Tuesday, March 16, 2010

Covering a riot

Washington DC in 1971

An American nightmare


The morning sky was dark with heavy clouds and a chill nipped at my neck as I watched the police ready for a battle that I knew would come. Over 10,000 students had descended on Washington DC in 1971 with the stated objective of shutting the city down. Anti-war protest had grown in intensity as the Vietnam War had groaned on.

I had suffered a broken collarbone covering the Democratic Convention in Chicago in 1968 and had watched white American students become more radicalized in the intervening years. There had been a time when the Black Panthers and the Black Muslims had been America’s most radical voices. Now it was young white groups that led the list of America radicalism that was sweeping the country.            

I had arrived in Washington three days earlier. I had been covering protest stories back to back from New York to California. Along the way I had met three different women whom I thought would change my life and didn’t. I was in need of companionship, a head on a soft pillow and someone to talk to. Now I was faced with covering a demonstration that I knew would be filled with violence.  With both sides on edge I would again put myself in the middle as I tried to broker a good story.

The day started with a ritual I always followed when covering a demonstration. I put a small bottle of vinegar and cotton in my shirt pocket-- my tear gas protection— and a mouth guard between my teeth. I had sports finders on my cameras so that it would be easy to see through them if the tear gas was bad. I put a blanket under my shirt to protect my body from the blows I knew were coming, and in my back pocket, a small flask of bourbon to steel my courage.           

It was just after 9am when the long line of protesters I had joined started their face off with the police. I had spent the previous night with the chief of police and he had told me that he had pledged to the attorney general that he would keep the city open at all cost.
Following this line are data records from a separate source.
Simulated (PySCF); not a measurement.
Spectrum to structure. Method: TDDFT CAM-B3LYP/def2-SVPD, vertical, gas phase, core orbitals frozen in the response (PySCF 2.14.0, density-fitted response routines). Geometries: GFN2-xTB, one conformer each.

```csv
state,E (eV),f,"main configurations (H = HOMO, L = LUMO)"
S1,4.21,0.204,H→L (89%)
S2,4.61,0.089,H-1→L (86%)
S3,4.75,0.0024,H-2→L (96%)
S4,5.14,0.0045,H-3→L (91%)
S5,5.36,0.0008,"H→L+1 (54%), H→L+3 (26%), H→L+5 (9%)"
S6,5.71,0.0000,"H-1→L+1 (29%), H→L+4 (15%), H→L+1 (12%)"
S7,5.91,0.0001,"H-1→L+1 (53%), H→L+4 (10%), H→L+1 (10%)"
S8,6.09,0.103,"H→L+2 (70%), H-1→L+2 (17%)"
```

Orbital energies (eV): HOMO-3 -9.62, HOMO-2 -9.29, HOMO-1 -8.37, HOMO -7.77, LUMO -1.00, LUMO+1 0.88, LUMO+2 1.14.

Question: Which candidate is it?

It was the perfect storm of a protest. White and black radicals had come together to fight the government over the war. They were well organized and backing down from the cops was out of the question. I was in the front row and to my left and right were two young women, both holding small flowers in their hands. As I watched, they held them forward as a peace offering to the line of police officers that was moving toward us in a slow and deadly march, their helmeted faces covered with gas masks. Over a loudspeaker I could hear the words “Disperse now or you will be arrested.”

 A cry went up from the protesters, “Kill the pigs,” as we moved forward. It was during moments like this that I always wondered to myself why I was doing this. I started to shoot pictures, my cameras my only defense as the police drew closer.

The police were launching tear gas into the crowd now and everyone around me was struggling to move forward. Reaching into my top pocket I pulled the cotton from the bottle and shoved it into my nose. My eyes burned but I could see well enough to shoot.

The police line was now only ten feet from where I stood. A young cop who couldn’t have been more than 20 swung his nightstick at me, catching the camera I was holding to my eye, smashing it to the ground. He pulled at my press tags and hit me hard on my blanketed shoulder, then on my legs and hands, dislocating my thumb. I buckled but didn’t go down. On my left shoulder I had a camera with a 300mm lens, and using it as a club, I swung wildly and the built in lens shade caught the young cop on his left cheek, causing him to stumbled backward. I pushed forward past him, somehow evading his grasp. Up ahead I could see the police command post. It was ten feet off the ground—the perfect spot to shoot.

On the police stand I saw a number of other photographers and they thankfully waved me up. It was like a life raft for a drowning man; the relief I felt made my heart skip about 50 beats. From there I had a great view of the action and was away from the grasp of the now-crazed police that had turned on the protesters with a vengeance.  

The protest lasted for another three days. In all, 2,500 protesters were arrested, 800 injured and four were killed.

 The image that leads this post was taken at 8:20 in the morning at the urging of Jerry Wilson, police chief of the Washington, DC police department.  As I looked at him addressing his top commander with his men behind him, I thought that it would be a short day for the demonstrators. I was so wrong. They came to Washington with passion and a cause they believed in: End the war at all cost. That anthem carried them for three long days and nights, but in the end, they had no choice but to choose the course of cessation.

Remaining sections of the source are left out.